‘Bruce McLaren was a talented engineer and a world class racing driver,’ observed Lord March at the start of his tribute to the great New Zealander, the Goodwood Revival this weekend celebrating 50 years of the McLaren marque. ‘He was highly-skilled, meticulous and always fun.’
An evocative collection of cars associated with McLaren’s career lapped the Goodwood Motor Circuit today, recalling a career that encompassed four grands prix wins as well as victory in the 1966 Le Mans 24 Hours.
The mighty sports racers that carried his name dominated the Can-Am series and an example of these was included in a line-up that ranged from Formula One Cooper-Climax to the Aston Martin Projects 212 and 214; Ford GT40 to McLaren’s own prototype road car, the M6GT.
Bruce’s daughter Amanda and sister Jan joined a host of Bruce’s friends and colleagues on the grid, such as legendary McLaren designer Gordon Coppuck and forthright team manager Alastair Caldwell. It was a fitting tribute to one of the sport’s most significant figures.
Saturday also featured a full programme of seven races with part one of the St Mary’s Trophy, for 1960s saloons, one of the most frenetic ever witnessed at a Goodwood Revival.

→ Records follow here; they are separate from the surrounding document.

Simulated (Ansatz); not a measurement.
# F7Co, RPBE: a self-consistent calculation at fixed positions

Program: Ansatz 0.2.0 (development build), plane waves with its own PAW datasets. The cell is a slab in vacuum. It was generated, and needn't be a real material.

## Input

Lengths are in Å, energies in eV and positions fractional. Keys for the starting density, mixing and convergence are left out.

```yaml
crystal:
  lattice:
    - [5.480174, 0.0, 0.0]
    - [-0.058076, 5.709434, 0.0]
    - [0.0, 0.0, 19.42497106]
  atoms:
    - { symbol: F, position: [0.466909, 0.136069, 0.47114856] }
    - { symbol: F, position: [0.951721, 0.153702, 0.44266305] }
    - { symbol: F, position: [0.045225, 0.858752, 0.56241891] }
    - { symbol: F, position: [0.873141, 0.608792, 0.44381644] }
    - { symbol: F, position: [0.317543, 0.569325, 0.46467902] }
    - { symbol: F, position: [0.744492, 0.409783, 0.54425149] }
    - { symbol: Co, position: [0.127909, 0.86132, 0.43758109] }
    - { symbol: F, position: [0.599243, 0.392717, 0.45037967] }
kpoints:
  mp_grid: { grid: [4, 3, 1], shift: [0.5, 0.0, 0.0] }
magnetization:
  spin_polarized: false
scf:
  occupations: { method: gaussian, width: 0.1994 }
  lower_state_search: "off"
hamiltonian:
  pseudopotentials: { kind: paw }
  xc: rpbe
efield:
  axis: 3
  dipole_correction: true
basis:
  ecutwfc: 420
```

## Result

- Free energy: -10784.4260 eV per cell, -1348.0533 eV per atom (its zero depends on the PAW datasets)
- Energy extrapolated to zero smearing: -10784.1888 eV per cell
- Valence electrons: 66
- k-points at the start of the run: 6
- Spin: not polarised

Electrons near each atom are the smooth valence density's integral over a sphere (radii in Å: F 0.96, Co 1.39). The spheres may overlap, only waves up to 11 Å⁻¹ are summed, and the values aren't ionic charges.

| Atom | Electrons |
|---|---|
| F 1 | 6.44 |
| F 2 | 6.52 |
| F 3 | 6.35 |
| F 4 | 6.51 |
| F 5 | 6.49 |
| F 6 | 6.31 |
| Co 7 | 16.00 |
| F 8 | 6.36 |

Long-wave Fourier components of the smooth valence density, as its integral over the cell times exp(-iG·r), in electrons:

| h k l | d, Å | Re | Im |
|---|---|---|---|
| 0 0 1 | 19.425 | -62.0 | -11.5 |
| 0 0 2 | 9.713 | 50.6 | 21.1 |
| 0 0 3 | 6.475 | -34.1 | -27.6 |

Nine times Le Mans winner Tom Kristensen blasted through the field from the back of the grid in his mighty Ford Fairlane Thunderbolt to overtake a hectic three-way battle that had been trading places for the lead. The most evocative race of the day must, though, have been the Lavant Cup that, this year, was held for drum-braked Ferrari sports prototypes of the 1950s and which was won by James Cottingham’s 500 TRC from 1957.
The Goodwood Revival is not, though, just about racing and another feature of today was the Bonhams Auction. The highlight was the sale of ‘Blue Lena’, the Bentley S3 Continental Flying Sports Spur Saloon of Keith Richards, which was bought for £763,100, this being the car, named after singer Lena Horne, that carried the Rolling Stones’ guitarist on many a journey.